Two days ago, I wrote in this space on Sunday's debacle in Los Angeles, at which pro-Palestinian (read pro-Hamas, pro-murder, pro-hostage-taking, pro-rape) demonstrators shut down access to the Adas Torah Synagogue in the heavily Jewish Pico-Robertson neighborhood. LAPD officers were slow to respond and ineffectual when they did respond, leading to speculation on social media that they were ordered to stand down in the face of pro-Palestinian provocation.
One should always be reluctant to ascribe to malice anything that can be explained by incompetence or inexperience, so, absent any credible report that someone did indeed order the police to stand down, I will continue to believe that when trouble broke out at the synagogue on Sunday, the LAPD was caught unprepared and unable, not unwilling, to quell the violence.
I didn't witness the incident, nor have I spoken with anyone present, so what follows is pure speculation, albeit based on more than 40 years in law enforcement, more than 30 of it with the LAPD. The first thing to keep in mind is that in the LAPD, Sundays are the least busy days of the week and therefore the most lightly staffed. What's more, the officers who are on duty on Sundays are often the least experienced, this owing to the fact that officers higher in seniority are given preference in selecting days off and that most of them choose to be off on weekends.
My speculation is supported by viewing video clips from the scene like this one, in which most of the officers' serial numbers are displayed on the back of their helmets. The higher the number, the newer the cop, and most of the officers depicted in this clip are pretty green.
What's more, the West Los Angeles Division is home to about 230,000 people spread across 64 square miles, yet patrolling the area on Sunday were probably no more than 16 officers and a sergeant or two. This crew would have been overseen by a watch commander back at the station, either a lieutenant or senior sergeant. Few if any of these officers would have had any significant training in crowd-control techniques. Both captains assigned to the station, the patrol commanding officer and the area commanding officer, would have been off duty (not that their presence would necessarily have helped).

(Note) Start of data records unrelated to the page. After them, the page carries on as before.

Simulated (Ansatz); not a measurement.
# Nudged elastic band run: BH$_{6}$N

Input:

In short, the available personnel at West L.A. Division were unable to contend with the situation at hand, necessitating the drawing of resources from the other divisions in the LAPD's West Bureau, Wilshire, Hollywood, Olympic, and Pacific, all of which would have had staffing and experience issues similar to those seen at West L.A. The department's cadre of officers best trained and equipped for crowd control, those assigned to Metropolitan Division, were either off duty or assigned elsewhere in the city.
Also keep in mind that, like the Hamas terrorists in Gaza they so admire, pro-Palestinian demonstrators in the U.S. welcome violent confrontations with the police, with the aim of generating provocative video clips that they can disseminate on social media and air on sympathetic media outlets. A case can be made for the police using restraint in dealing with such a mob, but only if the confrontation is exclusively between the mob and the police. However desirable it may be in some circumstances, restraint cannot come at the price of innocent blood. When innocent parties are being attacked, as occurred at the synagogue on Sunday, the time for restraint is over.
The ultimate decision on what police action to take in such a situation rests with the incident commander, who must weigh the law enforcement objectives against the resources available to achieve them. In this case, the objectives should have been clear enough, even to an inexperienced supervisor: protect lives and property and ensure the free exercise of rights guaranteed by the Constitution.
Yes, the pro-Palestinians have the right to protest in front of a synagogue but not to limit the safe access to it by those choosing to enter. Protesters blocking access to the synagogue should have been warned to move, and those failing to do so should have been arrested. It baffles me that, if the account from The Free Press writer Noah Pollack is accurate (and I have no reason to doubt it), the police didn't issue such an order and enforce it, using whatever lawful force was necessary.
Though I doubt the police at the synagogue on Sunday were under orders to stand down, is such an order unthinkable? Given how politicized the police profession has become, especially in cities, like Los Angeles, governed by leftists, the answer, sadly, is no. If L.A. Mayor Karen Bass, Brandon Johnson in Chicago, or Eric Adams in New York, to name just three prominent examples — if any of them were to detect an advantage in restraining the police from taking action against some group of favored political allies, would any of them be shy about communicating their preference to their police chiefs? And would those chiefs have the courage to uphold the law despite the mayor's wishes?
Sadly, it bears reminding that the war in Gaza continues and that there are still hostages, including Americans, being held there since being taken on October 7. Many of the perpetrators of the Oct. 7 atrocities remain at large and engaged in the war, including the architect of the attack, Hamas leader Yahya Sinwar. Pro-Palestinian protests will continue in this country until the Gaza war ends and very likely even longer.
Add to this already fraught climate the friction of the coming presidential election, and you have the ingredients for much tumult in the months to come. If politicians order their police officers to ignore lawbreaking, as was done for example in 2020 in Minneapolis, where the mayor ordered the police to abandon a police station to the incendiary whims of rioters, chaos inevitably follows.
A police officer has an obligation to disobey an order that is unlawful, immoral, or unethical, and any order that subjects innocent parties to peril would be all three. Who will stand tall when their moment to choose arrives?